How Website Advertising Works

Here is a guide to the three most common types of website adverts, with their advantages and disadvantages, and the way they work.

PPC adverts

The most common type of website advert that everyone knows is the PPC (pay per click) ad. This is the type that Google publish on their own search results pages, and on websites by invitation of the site owner. It's the Adwords / Adsense system that you arrange through Google or one of their agents. There are other channels for these ads.

When a visitor clicks on the ad, they are taken to the website in the advert. The owner of that target website pays a variable amount that might be 20c but can commonly be up to $1 to the owner of the website that published the ad, and Google get a percentage as a fee. The cost varies according to the competition - as with everything. This is how Google get their income, mainly as a cut from ads of this type, and it totals billions of dollars a year.

Some ads are very expensive and can be as much as $3 a click or more. As the cost is determined by the competition, the advertisers in effect bid for a place, and pay whatever they can afford for the top positions on the page, or accept a lower position at a lower cost, or drop out of the bidding.

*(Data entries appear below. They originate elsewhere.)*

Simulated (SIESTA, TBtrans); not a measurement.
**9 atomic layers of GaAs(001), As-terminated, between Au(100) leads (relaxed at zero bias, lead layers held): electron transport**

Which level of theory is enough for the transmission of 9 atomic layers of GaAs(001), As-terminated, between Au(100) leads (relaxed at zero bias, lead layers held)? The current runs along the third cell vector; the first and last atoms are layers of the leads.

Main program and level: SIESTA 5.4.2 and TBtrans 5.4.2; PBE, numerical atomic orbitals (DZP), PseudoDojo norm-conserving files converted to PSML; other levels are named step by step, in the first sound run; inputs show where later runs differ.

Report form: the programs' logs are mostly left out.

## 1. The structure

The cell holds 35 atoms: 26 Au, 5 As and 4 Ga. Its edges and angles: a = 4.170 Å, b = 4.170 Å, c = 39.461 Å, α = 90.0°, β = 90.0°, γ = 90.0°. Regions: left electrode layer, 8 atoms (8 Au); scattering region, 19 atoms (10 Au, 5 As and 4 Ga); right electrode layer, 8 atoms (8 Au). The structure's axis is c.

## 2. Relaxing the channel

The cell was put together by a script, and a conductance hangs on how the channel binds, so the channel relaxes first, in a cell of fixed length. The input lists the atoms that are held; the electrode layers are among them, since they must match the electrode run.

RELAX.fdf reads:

These ads are a good way to start marketing. As with all ads, the 'ad copy' - the wording - is critical. Get it right and people click on it. Get it wrong, and it's a waste of time as no one will click, though at least there is no (immediate financial) cost.

As an advertiser you will eventually become rated / ranked by the channel, according to how many clickthroughs you get; and if you are the publisher, you will be ranked according to how many clickthroughs you generate. Successful sites get a better deal all round.

Banner adverts

Next in popularity come banner ads. Again, as with 99% of web ads, the visitor clicks on the ad and goes to another site via a link. Banners (or buttons or any other size of display ad of this type) are displayed on sites according to how many 'impressions' an advertiser has bought, for example 10,000 a day, or a month. The cost is commonly $1 to $6 per thousand views of the ad, and this leads to the name for these ads: CPM or cost per mil (thousand).

An impression = a view. In other words, if 2,000 people see a page that has the ad on it once, then the ad has had 2,000 views or impressions. This is a cheap form of advertising in the main. The number of clickthroughs is not relevant to cost, as the cost is based on the number of times seen.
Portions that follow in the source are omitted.